So here we are at the end of our journey and Jean and I are sitting at
our fireside drinking a cup of tea. One who marries a Scottish lady must
acquire the habit of sitting at the fireside and drinking black tea and
indeed it is a delightful break in the cares and duties of the day. If
the tea is good and the fire burns merrily, one enjoys recreation and
rest. It's a good way to end the day.
The tea cozy at my lady's right hand keeps the tea hot for a long time
and there is nothing my lady enjoys better than filling one's cup. Many
cups of tea has she served to visiting friends from Britain and other
countries and how sociable and friendly a custom it is. The bellows
sends the sparks flying up the chimney when applied by my lady's
vigorous hands and she will tolerate no assistance either in building
her fire or keeping up the music of the snapping embers.

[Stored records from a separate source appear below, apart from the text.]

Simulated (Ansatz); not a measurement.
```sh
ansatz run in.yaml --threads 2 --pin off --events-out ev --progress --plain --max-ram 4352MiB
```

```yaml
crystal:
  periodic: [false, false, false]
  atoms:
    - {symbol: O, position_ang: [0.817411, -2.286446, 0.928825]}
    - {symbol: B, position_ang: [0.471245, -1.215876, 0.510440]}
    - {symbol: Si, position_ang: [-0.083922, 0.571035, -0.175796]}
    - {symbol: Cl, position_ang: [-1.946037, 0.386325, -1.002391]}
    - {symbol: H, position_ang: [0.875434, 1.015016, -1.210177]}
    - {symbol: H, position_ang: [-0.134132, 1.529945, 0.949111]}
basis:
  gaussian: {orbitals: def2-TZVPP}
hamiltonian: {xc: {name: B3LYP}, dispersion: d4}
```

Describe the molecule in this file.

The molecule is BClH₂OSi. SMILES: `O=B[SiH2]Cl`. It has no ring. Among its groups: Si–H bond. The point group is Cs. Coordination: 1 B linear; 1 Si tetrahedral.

Queen of the fireside and the teatable at "Comely Bank" is my lady Jean
and the thought often comes to me that her steadfast devotion to duty
was not excelled even by grandmother. I am indeed a fortunate man; of
that I am sure and this is the very place and this is the very hour for
reverie even though lady Jean maintains that my reveries far too
frequently are preludes to cat naps and my cat naps preludes to slumber
outright.
At our fireside scores of friends from all corners of the globe have
delighted us by their presence. They have come as the result of my
planting a sapling in 1905. The first Rotary Club was that sapling. It
has grown into a mighty tree in whose shade it is delightful to dwell.
Tonight my thoughts most naturally drift back to grandfather,
grandmother, the boy I once knew, and to My Valley. There is sweet music
in the mountains; the rhythmic fall of the woodsman's axe; the mooing of
the cows in the pasture; the cackle of hens in the barnyard advertising
their wares; a rooster's strident proclamation of daybreak; the chorus
of catbirds, orioles, robins, field sparrows and wrens; the mournful
cooing of a dove in the distance telling its sad story of unrequited
love; and far down in the valley, the liquid tones of a meadow lark
calling to its mate, while in the slough alongside the railroad track
ridiculously pompous and lovesick bullfrogs swell themselves into
prodigious proportions and give voice to their springtime roundelays.
In the late Summer, locusts and untold thousands of tiny insects, all
join in a mighty hum to make themselves collectively heard.
In the early autumn, crickets and katydids sit up all night announcing
that the leaves of the maple trees are already beginning to show color;
that the pageant will soon be on and that some night in the not too
distant future, when the eyes of the home folks are closed in sleep,
mystic winter will creep silently into the valley and gently lay upon
all the great outdoors its crystal white blanket of snow to keep things
warm until the spring-time resurrection comes.
No one knows how long such thoughts might have continued had not a voice
broken in, "Why, I declare! I believe you have been asleep, Paul; wake
up and drink another cup of tea; the fire is burning low and we must
soon be in bed." So goeth life at "Comely Bank."
God grant that my vision of the faults of men and of nations be dimmed
and my vision of their virtues be brightened.
-Paul P. Harris.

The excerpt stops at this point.